Introduction to MPI

This tutorial will provide an introduction to the Message Passing Interface (MPI) library. The goal of this tutorial is to enable people to write, compile, and execute simple MPI programs on parallel computers.

1. Introduction

  • 1.1What is MPI?

    • A message-passing library specification
      • message-passing model
      • not a compiler specification
    • For parellel computers, clusters, and heterogeneous networks
    • Designed to permit the development of parallel software libraries
    • Designed to provide access to advanced parallel hardware
      • end users
      • library writers
      • tool developers
  • 1.2 Motivation for a "New Design"

    • Message Passing now mature as programming paradigm
      • Well undestood
      • efficient match to hardware
      • many applications
    • Vendor systems not portable
    • Portable systems are mostly research projects
      • incomplete
      • lack vendor support
      • not at most efficient level
    • Few systems offer the full range of desired features: such as modularity for libraries, access to peak performance, portability,heterogeneity, perforamnce measurement tools, etc...
  • 1.3 The MPI Process

    • Began at Williamsburg Workshop in APril, 1992
    • Organized at the Supercomputing '92 (November)
    • Followed HPF format and process
    • Met every six weeks for two days
    • Extensive, open email discussions
    • Drafts, readings, votes
    • Pre-final draft distributed at Supercomputing'93
    • Two-month public comment period
    • Final version of draft in May 1994
    • Widely available on the web, ftp sites, netlib
    • Public implementations available
    • Vendor implementations available
  • 1.4 Who designed MPI?

    • Broad participation
    • Vendors: IBM, Intel, TMC, Meiko,Cray,Convex, Ncube
    • Libraries writers: PVM, p4, Zipcode, TCGMSG, Chameleon, Express, Linda
    • Application specialists and consultants: Companies, Laboratories, Universities
  • 1.5 Is MPI Large or Small?

    • MPI is large (125 functions)
      • MPI extensive functionality requires many functions
      • Number of functions not necessarily a measure of complexity
    • MPI is small ( 6 functions)
      • Many parallel programs can be written with just 6 basic functions

2. MPI Programs

To get a feel for writing MPI programs, we'll focus on the simplest program imaginable, the standard Hello world program. The basic outline of an MPI program follows these general steps:

  • initialize for communications
  • do the communications necessary for coordinating computation
  • exit in a "clean" fashion from the message-passing system when done communicating

MPI has over 125 functions. However, a beginning programmer usually can make do with only six of these functions. These six functions are illustrated in our sample program.

2.1. Format of MPI calls

First, we'll look at the actual calling formats used by MPI.

  • C bindings

    For C, the general format is

    rc = MPI_Xxxxx(parameter, ... )

    Note that case is important here. For example, MPI must be capitalized, as must be the first character after the underscore. Everything after that must be lower case. Rc is a return code, and is type integer.

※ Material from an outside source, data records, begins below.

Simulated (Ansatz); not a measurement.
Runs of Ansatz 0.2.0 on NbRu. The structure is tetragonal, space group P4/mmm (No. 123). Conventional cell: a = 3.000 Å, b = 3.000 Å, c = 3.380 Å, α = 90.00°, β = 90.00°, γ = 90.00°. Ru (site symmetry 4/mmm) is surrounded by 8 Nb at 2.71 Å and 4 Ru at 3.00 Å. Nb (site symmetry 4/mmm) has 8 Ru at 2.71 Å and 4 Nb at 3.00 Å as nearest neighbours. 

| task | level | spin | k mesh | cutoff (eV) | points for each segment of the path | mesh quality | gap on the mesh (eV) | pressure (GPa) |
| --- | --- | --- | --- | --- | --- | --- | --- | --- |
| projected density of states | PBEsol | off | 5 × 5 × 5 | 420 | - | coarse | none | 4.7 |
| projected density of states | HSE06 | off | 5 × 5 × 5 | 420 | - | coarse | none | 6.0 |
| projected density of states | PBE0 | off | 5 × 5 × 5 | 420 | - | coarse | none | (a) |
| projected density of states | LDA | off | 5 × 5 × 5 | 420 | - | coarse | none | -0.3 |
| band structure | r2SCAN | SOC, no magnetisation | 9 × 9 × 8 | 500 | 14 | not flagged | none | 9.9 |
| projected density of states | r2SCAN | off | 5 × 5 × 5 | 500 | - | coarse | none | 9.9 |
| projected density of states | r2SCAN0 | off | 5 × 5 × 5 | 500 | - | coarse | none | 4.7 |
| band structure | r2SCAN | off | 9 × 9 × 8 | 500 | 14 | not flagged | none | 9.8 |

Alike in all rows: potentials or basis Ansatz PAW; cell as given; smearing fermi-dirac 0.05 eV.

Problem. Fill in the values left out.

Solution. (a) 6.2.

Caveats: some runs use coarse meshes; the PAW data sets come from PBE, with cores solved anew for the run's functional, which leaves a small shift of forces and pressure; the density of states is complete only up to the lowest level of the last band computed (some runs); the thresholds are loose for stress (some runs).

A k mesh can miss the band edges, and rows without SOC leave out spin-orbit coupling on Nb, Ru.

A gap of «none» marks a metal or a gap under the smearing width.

    C programs should include the file "mpi.h". This contains definitions for MPI constants and functions.

  • Fortran bindings

    For Fortran, the general form is

    Call MPI_XXXXX(parameter,..., ierror)

    Note that case is not important here. So, an equivalent form would be

    call mpi_xxxxx(parameter,..., ierror)

    Instead of the function returning with an error code, as in C, the Fortran versions of MPI routines usually have one additional parameter in the calling list, ierror, which is the return code.

    Fortran programs should include 'mpif.h'. This contains definitions for MPI constants and functions.

  • Both C and Fortran

    The exceptions to the above formats are the timing routines (MPI_WTIME and MPI_WTICK) which are functions for both C and Fortran, and return double-precision reals.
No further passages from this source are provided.